Confidence is one of the greatest gifts a parent can give their child.
Carl Pickhardt, a psychologist and author of 15 parenting books, says a kid who lacks confidence will be reluctant to try new or challenging things because they’re scared of failing or disappointing others.
This can end up holding them back later in life and prevent them from having a successful career.
As a parent, it’s your job to encourage and support your child as they attempt to tackle difficult tasks. Here’s how:
Natalie Walters contributed to a previous version of this article.
When you're growing up, the journey is more important than the destination.
So whether your child makes the winning goal for his team or accidentally kicks it out of bounds, applaud their effort, Pickhardt says. They should never feel embarrassed for trying.
'Over the long haul, consistently trying hard builds more confidence than intermittently doing well,' he explains.
Encourage your child to practice whatever it is they're interested in -- but do so without putting too much pressure on them.

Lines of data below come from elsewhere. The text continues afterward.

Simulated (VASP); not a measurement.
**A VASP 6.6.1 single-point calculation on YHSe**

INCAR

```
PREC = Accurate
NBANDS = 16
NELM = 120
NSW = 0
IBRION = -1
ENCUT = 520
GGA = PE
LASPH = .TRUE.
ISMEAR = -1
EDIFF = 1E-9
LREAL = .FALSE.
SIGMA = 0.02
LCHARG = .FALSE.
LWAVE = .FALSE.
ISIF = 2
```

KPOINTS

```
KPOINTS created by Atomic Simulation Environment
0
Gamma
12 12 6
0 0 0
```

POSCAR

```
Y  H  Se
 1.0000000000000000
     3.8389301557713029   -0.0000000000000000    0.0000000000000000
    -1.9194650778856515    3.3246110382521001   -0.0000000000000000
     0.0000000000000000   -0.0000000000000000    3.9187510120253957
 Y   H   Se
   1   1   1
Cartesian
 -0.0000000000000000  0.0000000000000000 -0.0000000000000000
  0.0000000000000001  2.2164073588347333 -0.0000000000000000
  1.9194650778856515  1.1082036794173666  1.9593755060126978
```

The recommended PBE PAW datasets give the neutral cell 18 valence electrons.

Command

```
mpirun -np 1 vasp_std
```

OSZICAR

Harmony Shu, a piano prodigy, told Ellen DeGeneres that she started practicing when she was just 3 years old.
'Practice invests effort in the confident expectation that improvement will follow,' Pickhardt explains.
If you do the hard work for your child then they will never develop the abilities or the confidence to figure out problems on their own.
'Parental help can prevent confidence derived from self-help and figuring out on the child's own,' Pickhardt explains.
In other words, better that your child gets a few B's and C's rather than straight A's, so long as they are actually learning how to solve the problems and do the work.
Don't expect your child to act like an adult. 'When a child feels that only performing as well as parents is good enough, that unrealistic standard may discourage effort,' he says. 'Striving to meet advanced age expectations can reduce confidence.'
Sometimes a child's endless stream of questions can be tiresome, but it should be encouraged.
Paul Harris of Harvard University told The Guardian that asking questions is a helpful exercise for a child's development because it means they realise that 'there are things they don't know ... that there are invisible worlds of knowledge they have never visited.'
When children start school, those from households that encouraged curious questions have an edge over the rest of their classmates because they have had practice taking in information from their parents, The Guardian reported, and that translates to taking in information from their teacher. In other words, they know how to learn better and faster.
Special treatment can communicate a lack of confidence, Pickhardt says. 'Entitlement is no substitute for confidence.'
Nothing will discourage your child more than criticising his or her efforts. Giving useful feedback and making suggestions is fine -- but never tell them they're doing a bad job.
If your kid is scared to fail because they worry you'll be angry or disappointed, they will never try new things.
'More often than not, parental criticism reduces the child's self-valuing and motivation,' says Pickhardt.
'Learning from mistakes builds confidence,' he says. But this only happens when you, as a parent, treat mistakes as an opportunity to learn and grow.
Don't be over-protective of your child. Allow them to mess up every now and then, and help them understand how they can better approach the task next time.
Pickhardt says parents should see 'uh-oh' moments as an opportunity to teach their kids not to fear failure.
Pickhardt says you, as a parent, have a responsibility to 'increase life exposures and experiences so the child can develop confidence in coping with a larger world.'
Exposing children to new things teaches them that no matter how scary and different something seems, they can conquer it.
You are your child's hero -- at least until they're a teenager.
Use that power to teach them what you know about how to think, act, and speak. Set a good example, and be a role model.
Pickhardt says watching you succeed will help your child be more confident that they can do the same.
Life is not fair. It's hard, and every child will have to learn that at some point.
When they do encounter hardships, Pickhardt says parents should point out how enduring these challenges will increase their resilience.
It's important to remind your child that every road to success is filled with setbacks, he adds.